India strips four million of citizenship

  30 July 2018    Read: 1380
India strips four million of citizenship

India has published a list which effectively strips some four million people in the north-eastern state of Assam of their citizenship.

The National Register of Citizens (NRC) is a list of people who can prove they came to the state by 24 March 1971, a day before Bangladesh declared independence.

India says the process is to root out hordes of illegal Bangladeshi migrants.

But it has sparked fears of a witch hunt against Assam's ethnic minorities.

Fearing violence, officials say that no-one will face immediate deportation.

They say that a lengthy appeal process will be available to all - even if it means millions of families will live in limbo until they get a final decision on their legal status.

Hundreds of thousands of people fled to neighbouring India after Bangladesh declared itself an independent country from Pakistan on 25 March 1971, sparking a bitter war. Many of the refugees settled in Assam, a state which now has more than 30 million people.

The Indian government considers those who arrived before the war began as legitimate citizens.

But this does not reassure Hasitun Nissa, who spoke to the BBC's Joe Miller days before the list was published. She has never known a home outside the floodplains of Assam.

It's where the 47-year-old schoolteacher spent her childhood, where she studied, where she got married and where she had her four children.
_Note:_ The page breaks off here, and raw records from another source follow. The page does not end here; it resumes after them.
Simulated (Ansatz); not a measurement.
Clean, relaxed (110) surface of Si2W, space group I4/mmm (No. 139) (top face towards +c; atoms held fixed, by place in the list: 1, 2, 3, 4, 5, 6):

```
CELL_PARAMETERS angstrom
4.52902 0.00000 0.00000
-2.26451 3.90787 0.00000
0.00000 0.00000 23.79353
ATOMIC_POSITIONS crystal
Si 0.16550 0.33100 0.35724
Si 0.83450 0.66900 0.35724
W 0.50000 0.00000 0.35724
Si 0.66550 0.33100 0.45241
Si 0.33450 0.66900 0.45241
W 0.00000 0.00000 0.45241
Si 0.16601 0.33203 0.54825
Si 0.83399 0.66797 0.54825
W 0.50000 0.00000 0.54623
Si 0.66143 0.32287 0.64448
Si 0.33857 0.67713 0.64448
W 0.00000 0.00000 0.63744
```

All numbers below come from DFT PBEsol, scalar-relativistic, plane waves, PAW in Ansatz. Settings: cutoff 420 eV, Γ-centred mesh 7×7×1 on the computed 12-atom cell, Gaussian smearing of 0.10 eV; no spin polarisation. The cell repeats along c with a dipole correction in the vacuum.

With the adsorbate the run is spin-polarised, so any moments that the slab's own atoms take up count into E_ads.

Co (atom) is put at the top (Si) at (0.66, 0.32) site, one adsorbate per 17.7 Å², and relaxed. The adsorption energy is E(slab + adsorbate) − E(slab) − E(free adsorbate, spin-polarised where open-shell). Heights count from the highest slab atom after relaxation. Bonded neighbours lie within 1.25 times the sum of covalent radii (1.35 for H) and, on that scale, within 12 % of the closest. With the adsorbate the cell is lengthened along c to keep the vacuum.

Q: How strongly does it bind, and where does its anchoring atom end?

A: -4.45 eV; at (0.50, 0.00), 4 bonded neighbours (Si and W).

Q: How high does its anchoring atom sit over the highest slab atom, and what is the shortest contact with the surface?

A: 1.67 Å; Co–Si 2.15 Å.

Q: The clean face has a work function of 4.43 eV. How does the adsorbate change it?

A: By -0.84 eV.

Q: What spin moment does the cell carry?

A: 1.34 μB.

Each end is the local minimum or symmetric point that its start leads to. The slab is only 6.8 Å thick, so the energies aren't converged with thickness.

She said her family arrived in India before 1971 but she expected to be stripped of her Indian citizenship, and feared her land rights, voting rights and freedom would be in peril.

She's not alone. Around four million Bengalis - a linguistic minority in Assam - have now fallen foul of the long, bureaucratic process.

As per the Assam Accord, an agreement signed by then PM Rajiv Gandhi in 1985, all those who cannot prove that they came to the north-eastern state before 24 March 1971, will be deleted from electoral rolls, and expelled.

But activists say the NRC is now being used as a pretext for a two-pronged attack - by Hindu nationalists and Assamese hardliners - on the state's Bengali community, a large portion of whom are Muslims.

Like Hasitun, many Bengalis live in the wetlands dotted along the Bramaputra river, moving around when water levels rise. Their paperwork, if it exists, is often inaccurate.

Officials claim illegal Bangladeshis are enmeshed in the Bengali population, often hiding in plain sight with forged papers - and a thorough examination of all documents is the only way to find them.

But Bengali campaigner Nazrul Ali Ahmed is adamant that the NRC is serving another agenda entirely.

"It is nothing but a conspiracy to commit atrocities," he told the BBC.

"They are openly threatening to get rid of Muslims, and what happened to the Rohingya in Myanmar, could happen to us here".

Such alarming comparisons are dismissed by Prime Minister Narendra Modi's government, which emphasises that the NRC is an apolitical task, overseen by the country's secular Supreme Court.